Promise of changes cools taxi drivers’ Uber ire

A protest by taxi drivers in Prague in 2017, photo: Ľubomír Smatana, Czech Radio

A protest by taxi drivers that would have again blocked the streets of Prague on Thursday was cancelled after a meeting between their representatives and government members. Taxi companies have been assuaged by pledges to reign in the target of their ire: Uber and similar services.

A protest by taxi drivers in Prague in 2017,  photo: Ľubomír Smatana,  Czech Radio
Taxi drivers deliberately created tailbacks that held up traffic in the Czech capital last Thursday and Friday and again this Monday. They were protesting against app-based services like Uber, which have made significant inroads into their business and which they regard as unfair competition.

Taxi firms had been planning to mount another protest on Thursday. However, they called it off after talks between their representatives and Prime Minister Andrej Babiš and other cabinet members at the Office of the Government.

The minister of transport, Dan Ťok, told reporters after Wednesday’s meeting that he would put forward fresh legislation to curb the current activities of Uber, Taxify and similar services.

“Today this form of mediation is considered a free business. But it should be an authorised business. It should be clear that the mediation of rides can only be done by licensed taxi drivers. Some companies are abusing the current situation by presenting it as ordering a shared ride with anybody who has a driving license and a car.”

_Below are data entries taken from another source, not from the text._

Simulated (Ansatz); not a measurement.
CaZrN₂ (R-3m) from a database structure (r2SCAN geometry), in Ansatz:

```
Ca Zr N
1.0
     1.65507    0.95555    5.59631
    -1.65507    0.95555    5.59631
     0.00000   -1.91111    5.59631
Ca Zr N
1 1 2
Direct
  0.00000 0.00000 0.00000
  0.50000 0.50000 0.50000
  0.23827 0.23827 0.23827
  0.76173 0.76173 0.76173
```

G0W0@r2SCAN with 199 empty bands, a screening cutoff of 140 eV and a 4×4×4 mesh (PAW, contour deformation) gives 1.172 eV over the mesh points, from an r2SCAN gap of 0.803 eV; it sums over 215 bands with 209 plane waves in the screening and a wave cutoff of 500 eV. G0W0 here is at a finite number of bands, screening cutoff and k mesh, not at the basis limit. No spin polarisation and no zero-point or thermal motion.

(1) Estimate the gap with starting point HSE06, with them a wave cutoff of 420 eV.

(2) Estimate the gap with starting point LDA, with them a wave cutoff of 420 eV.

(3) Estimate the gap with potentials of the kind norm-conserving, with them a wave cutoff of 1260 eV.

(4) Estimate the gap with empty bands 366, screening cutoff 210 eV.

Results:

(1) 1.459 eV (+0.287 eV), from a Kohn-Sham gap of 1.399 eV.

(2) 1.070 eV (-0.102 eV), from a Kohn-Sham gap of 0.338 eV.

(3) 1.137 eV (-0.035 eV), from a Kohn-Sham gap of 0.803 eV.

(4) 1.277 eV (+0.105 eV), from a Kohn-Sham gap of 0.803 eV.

Also present at the meeting on Wednesday was Karolína Venclová, deputy leader of an association of taxi drivers. She welcomed the government’s position.

“They are issuing a statement aimed at Uber and Taxify calling on them to respect the laws of this country. That’s already a major step. It never happened here before that the government acknowledged that we are probably in the right, or that right is on our side.”

Ms. Venclová also said that she expected Uber and like companies to either withdraw from the market or adhere to the appropriate regulations.

Dan Ťok,  photo: Filip Jandourek,  Czech Radio
For her part, Uber spokeswoman Miroslava Jozová struck a conciliatory tone when she spoke to Czech Radio.

“We think it’s appropriate to regulate companies like Uber. We welcome efforts by the Czech government to accelerate that process. We’re willing to hold discussions and to find solutions to the future of transport with all sides, so that we do what is right for users, for drivers and for cities.”

ANO MP Patrik Nacher said that next week a meeting should be called at the lower house of all deputies clubs that support the introduction of legislation to curb the activities of Uber et al.

Meanwhile, taxi sector leader Karolína Venclová said her organisation’s members may have called off Thursday’s action, but they were still on “protest alert”.